Truss Rods Explained
Truss rods were developed to help wooden guitar necks withstand the constant tension of steel guitar strings. They are also adjustable, allowing players to change the curvature of their neck for the best playing action. There is always ongoing refinement, but truss rods generally fall into two categories: the Vintage Single style and the Double-Expanding style. Both are available from Warmoth.
The Vintage Truss Rod
The first and oldest design we call "vintage." This is the style of rod used by both Fender® and Gibson®. It consists of a single steel rod, typically 3/16" in diameter, inset into a concave trench below the fretboard. It is anchored to the neck at both ends. One end is a fixed anchor, the other end is an threaded, adjustable anchor (threaded 10-32).
Key to the function of this rod is the concave slot or trench in which it is installed. Tightening the adjusting nut causes the rod
to pull upwards towards a straight line, thereby exerting upward pressure in the middle of the arc.
The blue arrows indicate the compression forces exerted lengthwise upon the neck. The brown arrows indicate the forces bearing up on
the center of the neck. The green arrows indicate the resulting neck movement, which helps determine string action height and corresponding relief.
Benefits of the vintage truss rod
- Light weight and minimum mass
- Closest to vintage tone
- Less torque required for adjustment
- Adjusts at the headstock on Warmoth Vintage/Modern necks
- Requires frequent adjustments with seasonal humidity changes
- Inward compression of the wood causes eventual neck distortions (lumps and bumps in the fretboard)
- More difficult installation with fitted skunk stripe
The Double-Expanding Truss Rod
The second design is a double rod made of two steel shafts welded together at one end. A long threaded nut at the other end provides adjustment and focuses the truss action away from the unmovable heel joint. This design is used by Rickenbacker®. The double rod is installed in a straight trench below the fretboard, approximately 3/8" deep. It is anchored only to itself, and not the neck wood.
When flexed in the neck, resulting pressures are shown above. The blue arrows show the inward compression, which is absorbed by the rod itself and not the neck wood. The brown arrows show the two rod ends exerting strong downward forces while the middle pushes up uniformly. The resulting neck movements shown with the green arrows, determines string action height and corresponding relief.
The force exerted by the tail end of the double rod is considerable. There must be a minimum 1/8" of wood below the rod end to prevent wood failure in this area. This becomes a concern only when thinning a neck beyond factory engineered dimensions. All Modern necks exceed this engineering requirement.
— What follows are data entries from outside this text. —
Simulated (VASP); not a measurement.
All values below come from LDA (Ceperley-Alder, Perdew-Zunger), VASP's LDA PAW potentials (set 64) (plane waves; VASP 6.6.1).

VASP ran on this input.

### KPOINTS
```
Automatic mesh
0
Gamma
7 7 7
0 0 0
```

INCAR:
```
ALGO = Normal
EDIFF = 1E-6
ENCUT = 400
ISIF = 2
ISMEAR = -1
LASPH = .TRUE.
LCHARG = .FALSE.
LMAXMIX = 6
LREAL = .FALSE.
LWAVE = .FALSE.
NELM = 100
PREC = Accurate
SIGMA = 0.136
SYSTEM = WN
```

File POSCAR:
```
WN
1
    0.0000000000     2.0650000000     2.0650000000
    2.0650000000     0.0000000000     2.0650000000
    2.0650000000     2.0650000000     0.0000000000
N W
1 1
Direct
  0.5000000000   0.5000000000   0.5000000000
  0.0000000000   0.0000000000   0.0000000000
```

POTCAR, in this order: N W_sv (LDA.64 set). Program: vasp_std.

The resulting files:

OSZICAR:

Benefits of the double expanding truss rod
- Extremely stable, no seasonal adjustments are necessary
- Increased mass for longer sustain, cleaner and clearer tones
- No end to end wood compression to eventually distort the neck
- Heel adjusting on most necks
- Adjusts at the headstock on Warmoth Tiltback necks
- Weighs 3 ounces more than a vintage rod
- More torque required for adjustment
- More expensive to manufacture
A third design now enjoying some popularity is a variation of the vintage single rod which is adjustable in two directions. While
this design is touted to be superior, it is our opinion that well designed necks built from carefully selected and cured woods exhibit
none of the problems this design is proported to solve. Warmoth does not offer this style.
Which design is right for you? This is a personal choice with no wrong answer. To precisely replicate vintage tone, only the vintage rod will do. For stability and better sustain, only the double rod delivers.